2006 Scion xA - Review / Road Test

Scion's xA turns heads near Long Beach


Not all the gawpers at Scion's natty little xA were upstanding citizens. Some were painted on walls; some were council members.

All would be justifiably cheerful -- these grins wouldn't be painted on -- if they were to find themselves behind the wheel of a five-door 2007 xA which left me asking, exactly when did small cars get this fun?

Maybe it's the lack of small cars on the U.S. market right now, with the major domestic carmakers offering little in the way of gas-savers with small footprints on the wallet and planet.  Kia and Toyota lead the way with the Rio and Yaris respectively, and Daimler-Chrysler has long pledged to introduce its Smart model sooner though most probably later.
The xA, bless its cotton socks, is well nigh due for an upgrade, which it received in the form of a sparkling new xD apparently viewed by some 328 Scion owners at a private display in Miami beach in December.

But as all motoring journos were denied the pleasure of a junket to South Beach, I shall say no more on the subject.

Hey good lookin'



Bearing that in mind, it's probably best to look at the xA as a useful second-hand buy or one you could probably swing a bargain on if you mention the xD project to your friendly neighborhood dealer.

Still, never having gotten behind the wheel of an xA, though I loved its sister the xB - also to be replaced soon, apparently - I was real surprised when I jumped in, put the foot down, and toddled off in heavy city center traffic.

First thing you notice is that this feels tight, like a real car should, none of this budget quirks that you can, really, no longer expect to encounter among the bigger carmakers.  The steering works as it should; the interior doesn't look and feel cheap with lots of gauche seat cover patterns; there are no annoying blindspots; the stereo is not tinny.

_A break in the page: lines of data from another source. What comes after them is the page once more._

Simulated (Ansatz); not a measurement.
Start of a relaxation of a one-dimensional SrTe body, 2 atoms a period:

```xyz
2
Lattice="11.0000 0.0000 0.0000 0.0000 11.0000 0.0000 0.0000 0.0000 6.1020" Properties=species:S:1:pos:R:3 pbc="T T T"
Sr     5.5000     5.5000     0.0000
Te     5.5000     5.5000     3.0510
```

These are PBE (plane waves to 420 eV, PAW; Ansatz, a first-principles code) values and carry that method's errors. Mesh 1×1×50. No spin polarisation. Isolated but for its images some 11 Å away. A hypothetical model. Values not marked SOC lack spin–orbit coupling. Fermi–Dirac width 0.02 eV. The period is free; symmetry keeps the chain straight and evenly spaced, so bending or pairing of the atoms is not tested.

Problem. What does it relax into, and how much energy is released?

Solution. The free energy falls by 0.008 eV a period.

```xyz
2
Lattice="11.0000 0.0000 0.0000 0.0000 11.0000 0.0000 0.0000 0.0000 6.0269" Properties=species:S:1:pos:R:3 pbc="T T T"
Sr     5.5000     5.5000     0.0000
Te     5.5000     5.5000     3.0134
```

In fact, there was a massive woofer in the back cargo area - though the dog could still fit in comfortably - which provided a great sound to the stereo that topped an easily cumstomizable glass-tinted stereo rack for all the record players and 8-tracks that young people fill their cars with nowadays.

You'll know this is exceedingly useful if you've ever fitted a post-production car stereo/woofer/amplifier.  Scion's target market  - mainly teenagers and young professionals - are more likely than most to do just that.


The stereo sits under a central dash that houses the speedometer and fuel dial and the like, an idea that took off a good few years ago and one that I'm not totally convinced by, though the dials were extremely clear and easy to read, even from a hurried half glance at speed.

Fun car for zipping through traffic


High headlights



Pull off and the 1.5-liter 108 horsepower engine propels the car to a smooth crawl while the excellent five-speed automatic box steps quickly in line to give a driving experience of a car twice its price. Its ride is springy, not lurchy or soft, adding up to a perky experience on the road. And remember, any number of post-production add-ons are easily customizable to stiffen or lower  your chassis.

Its looks on the road aren't anything new, considering it's been little upgraded beyond a bonnet swoop or two since its
2003 release in California, 2004 nationwide. Looks as in any sector are important, but in the small car market it's the footprint that counts. And even with the five-door variant, it amounts to a 93.3-inch wheelbase.

Its footprint on the planet and wallet are easy too, with gas at 32 and 38 mpg town and highway respectively, and the outer dimensions don't translate into space gripes: you've got a good more than 40 inches of legroom up front, and more than enough in the back for two adults to sit comfortably.

Decent sized cargo area


Ready to roll


Options as across the Scion line are good as well as flashy, with side airbags and interior upgrades complemented by the iPod holder and hook-up. Crash ratings average four stars, excellent for a supermini; warranty is five year, 65,000 for the powertrain, 36,000 for basic.

Rated as a good, solid buy by most car sites, the xA really excels on customer satisfaction and ownership ratings, frequently scoring above nine out of 10 across the board.

And for an asking price of just over $12,000 MSRP, which you can probably negotiate down a way, a smile may be permanently pasted on your face too.